Re: [PATCH 11/24] xfs: create incore realtime group structures

Dave Chinner <david@xxxxxxxxxxxxx> · Tue, 27 Aug 2024 10:57:34 +1000

On Mon, Aug 26, 2024 at 12:14:04PM -0700, Darrick J. Wong wrote:
> On Mon, Aug 26, 2024 at 09:56:08AM +1000, Dave Chinner wrote:
> > On Thu, Aug 22, 2024 at 05:17:31PM -0700, Darrick J. Wong wrote:
> > > From: Darrick J. Wong <djwong@xxxxxxxxxx>
> > > 
> > > Create an incore object that will contain information about a realtime
> > > allocation group.  This will eventually enable us to shard the realtime
> > > section in a similar manner to how we shard the data section, but for
> > > now just a single object for the entire RT subvolume is created.
> > > 
> > > Signed-off-by: Darrick J. Wong <djwong@xxxxxxxxxx>
> > > ---
> > >  fs/xfs/Makefile             |    1 
> > >  fs/xfs/libxfs/xfs_format.h  |    3 +
> > >  fs/xfs/libxfs/xfs_rtgroup.c |  196 ++++++++++++++++++++++++++++++++++++++++
> > >  fs/xfs/libxfs/xfs_rtgroup.h |  212 +++++++++++++++++++++++++++++++++++++++++++
> > >  fs/xfs/libxfs/xfs_sb.c      |    7 +
> > >  fs/xfs/libxfs/xfs_types.h   |    4 +
> > >  fs/xfs/xfs_log_recover.c    |   20 ++++
> > >  fs/xfs/xfs_mount.c          |   16 +++
> > >  fs/xfs/xfs_mount.h          |   14 +++
> > >  fs/xfs/xfs_rtalloc.c        |    6 +
> > >  fs/xfs/xfs_super.c          |    1 
> > >  fs/xfs/xfs_trace.c          |    1 
> > >  fs/xfs/xfs_trace.h          |   38 ++++++++
> > >  13 files changed, 517 insertions(+), 2 deletions(-)
> > >  create mode 100644 fs/xfs/libxfs/xfs_rtgroup.c
> > >  create mode 100644 fs/xfs/libxfs/xfs_rtgroup.h
> > 
> > Ok, how is the global address space for real time extents laid out
> > across rt groups? i.e. is it sparse similar to how fsbnos and inode
> > numbers are created for the data device like so?
> > 
> > 	fsbno = (agno << agblklog) | agbno
> > 
> > Or is it something different? I can't find that defined anywhere in
> > this patch, so I can't determine if the unit conversion code and
> > validation is correct or not...
> 
> They're not sparse like fsbnos on the data device, they're laid end to
> end.  IOWs, it's a straight linear translation.  If you have an rtgroup
> that is 50 blocks long, then rtgroup 1 starts at (50 * blocksize).
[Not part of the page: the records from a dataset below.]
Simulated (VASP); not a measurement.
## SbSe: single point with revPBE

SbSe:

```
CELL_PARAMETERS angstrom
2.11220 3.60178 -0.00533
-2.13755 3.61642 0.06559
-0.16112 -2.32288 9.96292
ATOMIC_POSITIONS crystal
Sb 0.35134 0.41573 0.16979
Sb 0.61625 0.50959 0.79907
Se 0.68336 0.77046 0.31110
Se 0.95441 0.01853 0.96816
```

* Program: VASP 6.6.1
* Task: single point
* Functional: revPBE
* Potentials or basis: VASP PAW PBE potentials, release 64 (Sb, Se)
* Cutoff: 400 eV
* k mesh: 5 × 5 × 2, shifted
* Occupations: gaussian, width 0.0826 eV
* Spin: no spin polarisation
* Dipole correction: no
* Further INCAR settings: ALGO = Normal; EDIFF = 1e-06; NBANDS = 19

Yes, I figured that out later. I think that's less than optimal,
because it essentially repeats the problems we have with AGs being
fixed size without the potential for fixing it easily. i.e. the
global sharded fsbno address space is sparse, so we can actually
space out the sparse address regions to allow future flexibility in
group size and location work.

By having the rtgroup addressing being purely physical, we're
completely stuck with fixed sized rtgroups and there is no way
around that. IOWs, the physical address space sharding repeats the
existing grow and shrink problems we have with the existing fixed
size AGs.

We're discussing how to use the sparse fsbno addressing to allow
resizing of AGs, but we will not be able to do that at all with
rtgroups as they stand. The limitation is a 64 bit global rt extent
address is essential the physical address of the extent in the block
device LBA space.

> 
> This patch, FWIW, refactors the existing rt code so that a !rtgroups
> filesystem is represented by one large "group", with xfs_rtxnum_t now
> indexing rt extents within a group. 

Right, we can do that regardless of whether we use logical or
physical addressing for the global rtbno for sharded rtgroup layout.
the rtgno of 0 for that rtg always results in logical = physical
addressing.

> Probably it should be renamed to xfs_rgxnum_t.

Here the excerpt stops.